For Honor: Combat Trailer Analysis

Review the combats:

Okay, from its announcement I was interested in For Honor, but also hesitant about it, because it’s hard to tell what’s going on exactly. Like there’s 3 attack stances, controlled by the right stick (what controls the camera when you’re not locked onto a human opponent? What allows you to switch your lock-on between human opponents?) that clearly do different attacks, but the animations don’t have very clear arcs to them, and the UI here clearly indicates your opponent’s block stance as well as your own as a means of compensating for the unclear animations.

The npc rabble appear to go down in one hit, much like enemies in a dynasty warrior title, but also seem to be able to damage you. There are 5 segments of health on each player character, each sword blow seems to deal 1 segment of health, some abilities can deal partial damage to a segment, and some character classes lose partial segments on successful blocks, as seen near the end of the first commentated section of footage. (which makes sense, as they said the assassin’s class doesn’t have good defense)

There appear to be guard breaking moves, and things that have combined animations between both players that move them around, and I have no idea what triggers those or what they really do.

I don’t know how the hit ranges are determined, or whether the attacks are magnetic or not, or how attack animations are determined, and regrettably, that’s what this kind of comes down to. Attacks might be randomly chosen out of a bag for all 3 block zones, they might have predetermined looping sequences for all 3 block zones (preferable). There might be additional actions possible depending on the buttons you press that trigger those extra actions. It’s honestly hard to tell right now.

The other thing that is up in the air is the relationship between the block zones. In 2d fighting games, there are 3 possible properties an attack can have, high, mid, or low. You have 2 block zones, back, which blocks mid and high attacks, and downback, which blocks mid and low attacks. Mids and Lows are allowed to be fast in 2d fighting games, so downback is the default block zone, highs must be slower to allow for reaction time. In 3d fighting games the relationship is different. There are still high mid and low attacks, but a high block in a 3d fighter will block high and mid attacks, an a low block in a 3d fighter will block low attacks, and high attacks will miss, but mids will hit. In 3d fighters, mids and highs are allowed to be fast, but lows are the slow ones.

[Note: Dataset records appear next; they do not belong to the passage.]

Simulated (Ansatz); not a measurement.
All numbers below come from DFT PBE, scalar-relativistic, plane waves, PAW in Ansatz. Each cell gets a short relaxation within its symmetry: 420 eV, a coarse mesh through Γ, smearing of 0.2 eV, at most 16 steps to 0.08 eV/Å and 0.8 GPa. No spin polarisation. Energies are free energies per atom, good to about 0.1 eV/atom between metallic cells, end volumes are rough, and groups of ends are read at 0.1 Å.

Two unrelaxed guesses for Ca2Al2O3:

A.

In this game, all 3 block zones seem to be totally exclusive, so is there a relationship between attack speed and block zone that prioritizes any of them? Dunno. If there isn’t, then it’s a 3-way guessing game, which sucks, but if the attacks are animated well/consistently and you can play the range game footsie dance, then it might work.

If you can’t consistently produce attacks, it’ll suck, guaranteed. It pretty much hinges on that. Can’t tell yet.